Early bird gets the dollars

03 Mar, 2010 04:00 AM
MARCH may seem a trifle early to be planning the year’s grain marketing, with more farmers concerned with cleaning seed and ensuring input orders are on track than planning where to sell crops that have to get through the notoriously fickle Victorian season.

However, Southern Quality Produce (SQP) is offering a product that may make growers sit up and take notice, with premiums of up to $20 a tonne for wheat, $15/t for barley and $22/t for canola for deliveries to its pools as part of its Early Order Premium (EOP) program.

Importantly, the marketer has also included provisions for production failure, so farmers are not liable for massive wash-out costs.

SQP managing director Ben Fleay said there were tailored maximum cancellation fees of between $15-20/t to allow farmers to manage production risk.

He said the EOP program was designed to give growers access to an innovative product.

“We are at the forefront of grain pool innovation, and year after year tailor our EOP program to meet our grower customers’ specific needs, with the aim of delivering optimum returns and minimised risk,” he said.

“Once again, we are offering a limited exclusive offer to our grower customers who delivered to us last year through the 2009/10 EOP.

“We expect to be oversubscribed again this year, so we are encouraging growers to sign up early.”

The first round of EOP subscriptions closes on March 19.

Mr Fleay said he was pleased with SQP’s pool returns in 2009-10, pointing out the difference in performance between the SQP pools and selling at harvest.

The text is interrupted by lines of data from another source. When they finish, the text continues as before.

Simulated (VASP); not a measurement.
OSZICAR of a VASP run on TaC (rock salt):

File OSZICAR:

“There was a significant advantage in participating in our pools, as opposed to selling for cash at harvest.”

Another innovation used by SQP to attract tonnage is the chance to lock in a minimum guaranteed pool return should growers wish to limit their exposure to further downside in the market.

Anyone who takes the contract this month will be able to use all or part of their EOP to set themselves a minimum price, working along the principles of a put option.

“The current market conditions are probably unattractive to growers locking in a guaranteed minimum return price at the price levels on offer at the moment, but we’ll review it again in April,” Mr Fleay said.